I have a lookup table and I want to remove duplicates from the table itself. Not just when the table is being used.
There are 3 fields: ACCT, AUID, ADDR.
It is quite possible that a user may login from another PC, so I need to keep entries where the ACCT and AUID are the same but the ADDR is different. I using append=true in my outputlookup command to add new entries. Issue is, all entries are being added to the lookup, including those containing duplicate values of those 3 fields.
Here is my SPL (which is running in a dashboard).

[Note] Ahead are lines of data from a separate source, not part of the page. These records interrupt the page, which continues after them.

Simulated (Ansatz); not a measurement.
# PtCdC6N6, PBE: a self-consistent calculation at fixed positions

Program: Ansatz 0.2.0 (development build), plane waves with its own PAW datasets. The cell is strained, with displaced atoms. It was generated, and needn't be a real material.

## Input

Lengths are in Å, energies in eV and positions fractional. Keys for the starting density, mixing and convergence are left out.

index="linuxevents" AND host=rub.us AND source="/var/log/audit/audit.log" 
    AND acct="$userId_tok$"
| stats count by acct, auid, addr 
| fields acct, auid, addr 
| head limit=0 
| table acct, auid, addr --> 
| rename acct AS ACCT, auid AS AUID, addr AS ADDR 
| table ACCT, AUID, ADDR 
| outputlookup myAAAlookup.csv append=true

I am aware that I can run this to remove duplicates at search time.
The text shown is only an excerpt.